Juba, South Sudan,
May 8, 2021 — Briefing the new Special Representative of the UN Secretary General for South Sudan, Amb. Nicolas Haysom, on Thursday, South Sudan’s First Vice President, Dr. Riek Machar strongly emphasized that it is important to graduate unified forces, who are currently stranded in impoverished training centers, even if it means to graduate them without weapons.
The newly appointed Special Representative of the UN Secretary General visited FVP Machar after meeting President Kiir to hear Machar’s perspective and progress made on the implementation of the Revitalized Peace Agreement and general welfare of the country.
“The newly appointed Special Representative of the UN Secretary General for South Sudan, Nicolas Haysom, today discussed a wide range of issues with the First Vice President of the Republic, H.E. Dr. Riek Machar Teny.” Read part of a statement from the office of the First Vice President,
The First Vice President briefed the UN official at length on the progress made on the implementation of the peace agreement and also on the pending issues that are delaying the graduation and deployment of the necessary unified forces as stipulated in the transitional security arrangements.
“The First Vice President and the new chief of the United Nations Mission in South Sudan (UNMISS) discussed the status of the implementation of the 2018 Revitalized Agreement on the Resolution of the Conflict in the Republic of South Sudan (R-ARCISS), with emphasis on its challenges.” Machar’s press secretary office continued.
According to Dr. Machar it would be better to graduate the forces even if they don’t have weapons.
In a statement to the media after the meeting, the Special Representative said that he acquainted himself with a lot of issues at hand and his mission was to see how best to help the people of South Sudan in the transition.
Mr. Haysom said that a United Nations Experts Team on elections would be visiting South Sudan in the near future to help prepare the country to holds its first democratic elections since independence on July 9, 2011.
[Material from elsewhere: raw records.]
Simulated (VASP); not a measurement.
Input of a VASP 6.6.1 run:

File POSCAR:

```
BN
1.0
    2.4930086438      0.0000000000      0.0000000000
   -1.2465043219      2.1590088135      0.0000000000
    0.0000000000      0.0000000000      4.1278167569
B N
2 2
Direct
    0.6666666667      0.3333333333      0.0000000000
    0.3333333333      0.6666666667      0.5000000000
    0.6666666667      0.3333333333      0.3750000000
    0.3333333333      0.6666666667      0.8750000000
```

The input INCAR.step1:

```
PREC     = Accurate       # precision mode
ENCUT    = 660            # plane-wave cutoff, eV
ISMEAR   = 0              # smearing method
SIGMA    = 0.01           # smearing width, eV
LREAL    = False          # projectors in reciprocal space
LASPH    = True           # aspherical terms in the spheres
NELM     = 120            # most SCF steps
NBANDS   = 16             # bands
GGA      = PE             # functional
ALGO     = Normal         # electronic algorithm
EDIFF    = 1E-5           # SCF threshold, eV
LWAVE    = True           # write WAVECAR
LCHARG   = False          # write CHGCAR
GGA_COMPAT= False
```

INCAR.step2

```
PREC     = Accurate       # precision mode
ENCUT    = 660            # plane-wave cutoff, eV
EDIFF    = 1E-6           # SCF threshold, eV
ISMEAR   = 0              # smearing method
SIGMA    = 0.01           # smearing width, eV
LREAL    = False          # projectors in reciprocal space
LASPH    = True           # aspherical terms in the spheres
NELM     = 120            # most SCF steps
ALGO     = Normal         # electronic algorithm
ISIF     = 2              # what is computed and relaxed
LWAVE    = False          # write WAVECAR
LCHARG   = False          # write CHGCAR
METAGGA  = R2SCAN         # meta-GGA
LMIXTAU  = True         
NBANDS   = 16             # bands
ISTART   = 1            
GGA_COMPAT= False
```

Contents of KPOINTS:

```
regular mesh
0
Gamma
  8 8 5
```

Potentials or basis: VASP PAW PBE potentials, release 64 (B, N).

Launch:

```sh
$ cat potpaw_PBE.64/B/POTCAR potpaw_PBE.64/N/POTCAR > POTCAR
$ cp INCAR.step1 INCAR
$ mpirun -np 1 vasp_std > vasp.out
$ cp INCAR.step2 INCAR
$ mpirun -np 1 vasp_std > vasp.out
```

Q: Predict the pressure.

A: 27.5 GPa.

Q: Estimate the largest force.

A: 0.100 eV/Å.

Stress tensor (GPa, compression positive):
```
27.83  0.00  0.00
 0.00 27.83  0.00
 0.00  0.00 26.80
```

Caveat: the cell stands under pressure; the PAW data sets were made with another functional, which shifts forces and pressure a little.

He further reiterated that the two leaders also discussed regional issues, particularly in the Horn of Africa, which could cause instability and have implications on the world’s youngest nation
The new head of UNMISS, who is a South African by nationality, also emphasized on the need for dialogue and national reconciliation among the stakeholders and the people of South Sudan, a model that became successful in his country and also in Rwanda.